Sometimes you get a photo that is pretty impressive but just too dense, kinda like a really overdressed movie idol who can't spell.
The bottom shot was impressive but didn't speak in clear tones. It had a lot of reflection effect, unfortunately, TOO much. To me that was overkill when mated up with text... the picture image would compete with the writing I wanted to do with it. So, I thought, crop out a nice portion that is simpler.
I uploaded the picture to the Paint program and used the selection feature to "grab" the part which kind of looked like the shore of an island, losing most of the distracting reflection effect of the original shot and gaining a great focus on the colors and the essence of the shot. Your eye could now capture the image more quickly and it made a more concise impression.
Sometimes less is much more... and I think a lot of modern graphic designers are going back to that as witnessed by the increasing use of simple, almost cartoonish images in many magazine ads and sprinkled iconic colored graphic illustrations in the text areas, too. It's a fresh look, using broad simple colored backgrounds or plain white rather than a lot of cluttered backgrounds.

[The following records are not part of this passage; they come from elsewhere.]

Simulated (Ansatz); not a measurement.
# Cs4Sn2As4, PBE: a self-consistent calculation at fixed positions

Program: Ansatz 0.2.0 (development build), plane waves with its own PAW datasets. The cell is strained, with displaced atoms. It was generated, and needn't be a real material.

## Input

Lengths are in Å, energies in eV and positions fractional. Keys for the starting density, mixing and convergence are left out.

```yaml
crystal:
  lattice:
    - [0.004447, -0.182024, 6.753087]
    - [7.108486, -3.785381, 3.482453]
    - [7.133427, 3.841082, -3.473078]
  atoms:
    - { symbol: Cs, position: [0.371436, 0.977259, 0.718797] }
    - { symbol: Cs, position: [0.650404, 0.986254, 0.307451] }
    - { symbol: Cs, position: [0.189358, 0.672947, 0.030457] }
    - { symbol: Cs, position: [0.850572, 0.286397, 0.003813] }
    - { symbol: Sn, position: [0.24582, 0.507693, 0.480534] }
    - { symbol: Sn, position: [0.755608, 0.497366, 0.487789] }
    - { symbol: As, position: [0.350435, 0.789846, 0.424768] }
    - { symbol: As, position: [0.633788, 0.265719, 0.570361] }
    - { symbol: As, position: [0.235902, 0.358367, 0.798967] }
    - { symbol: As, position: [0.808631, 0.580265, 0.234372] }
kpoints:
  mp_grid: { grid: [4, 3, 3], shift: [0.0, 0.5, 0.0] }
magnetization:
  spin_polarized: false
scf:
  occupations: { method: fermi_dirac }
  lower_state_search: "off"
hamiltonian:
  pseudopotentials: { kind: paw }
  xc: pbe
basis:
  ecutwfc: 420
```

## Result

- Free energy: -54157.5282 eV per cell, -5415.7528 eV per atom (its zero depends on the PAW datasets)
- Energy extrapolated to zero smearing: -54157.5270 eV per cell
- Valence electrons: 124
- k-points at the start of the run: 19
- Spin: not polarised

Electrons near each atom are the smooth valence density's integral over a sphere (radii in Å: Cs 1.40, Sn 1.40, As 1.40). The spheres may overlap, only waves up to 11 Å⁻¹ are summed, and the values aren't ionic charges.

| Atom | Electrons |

Nothing's new, of course.... they did all this stuff back in the early days to illustrate all sorts of periodicals in one to three colors, where the images had to remain relatively simple. If you recall the early black and white Volkwagon ads or the placard ads in restaurants in the fifties for Coca Cola or certain brands of hot dogs or whatever, THEY used the principle of simplicity, never claiming to be high art. And the effect worked fine.
We can put photos in graphic framing or attention-getting backgrounds and mimic the same thing, which is kind of what this posting is all about.